Consider Alison Espach's debut as three novellas about and narrated by the same character at various points in her life. The third is sublime, the second is tedious, and the first is tragic and difficult to take; but to get the full effect of the third, it's necessary to push and halt through the others.
When THE ADULTS opens Emily Vidal is 14, the only child of a family in a suburban Connecticut enclave, and her parents have just decided to get divorced. Two things happen to Emily that year: She witnesses the death of a neighbor, and she gets involved in a rather complicated relationship, and coupled with the effects of the divorce, those experiences follow her into adulthood as we revisit her later in life.
Hyperdetailed, almost painful, this first section can be overwhelming to the extent to which it forces you behind Emily's eyes. The ADULTS opens with this sort of set piece at Emily's father's fiftieth birthday party out on the lawn, at which Emily (as teenagers do) is sulky, disruptive and in a way envious of all the other people who know what they ought to be doing. (Or so it seems to her.) The boy who likes her and the boy she likes are both at the party, and hard to separate. She doesn't know where she stands with her best friend. The accumulation of detail is critical, but a little bit hard to take.

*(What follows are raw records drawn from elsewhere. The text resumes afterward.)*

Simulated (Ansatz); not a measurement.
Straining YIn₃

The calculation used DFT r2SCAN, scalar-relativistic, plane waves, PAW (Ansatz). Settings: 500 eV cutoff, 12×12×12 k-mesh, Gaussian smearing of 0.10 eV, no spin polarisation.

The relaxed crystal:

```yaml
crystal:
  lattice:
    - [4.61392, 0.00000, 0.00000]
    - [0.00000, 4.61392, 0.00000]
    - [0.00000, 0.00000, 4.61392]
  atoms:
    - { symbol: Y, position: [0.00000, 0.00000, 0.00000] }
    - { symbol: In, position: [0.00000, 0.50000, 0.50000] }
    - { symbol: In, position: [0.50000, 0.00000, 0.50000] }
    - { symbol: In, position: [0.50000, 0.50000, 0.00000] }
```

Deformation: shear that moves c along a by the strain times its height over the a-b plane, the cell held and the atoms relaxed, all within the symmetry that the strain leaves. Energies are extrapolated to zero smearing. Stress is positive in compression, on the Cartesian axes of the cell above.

There's an overabundance of detail in the second section as well, but it isn't till the third section that it all snaps together. Not every sentence is packed with detail, but they all are pulling in unison toward a greater picture -- my favorite example being, and this is completely out of context, "Jonathan was asking me if I would like to pass him the bread basket as though it were an option to deny someone the bread basket." These are sentences that cut, but they also advance the conception of Emily as she moves away from these life-changing events and, yes, tries to measure her own maturity against the adults around her. I wouldn't call the second section of THE ADULTS a failure by that sense, but the details highlighted pull against any meaningful characterization that is going on, so the reader feels yanked in both directions at once.
As disturbing as I occasionally found THE ADULTS, it stays with me. That said, I had trouble finding the momentum to finish this book because some of the circumstances described in the beginning are difficult to comprehend. If having the impulse to shout at a fictional character (or a few) is not fun for you, you're not going to even get through the beginning of this book, but if you can hang on: it gets better.
My interest in this book was piqued when I saw Espach compete in Literary Death Match earlier this year.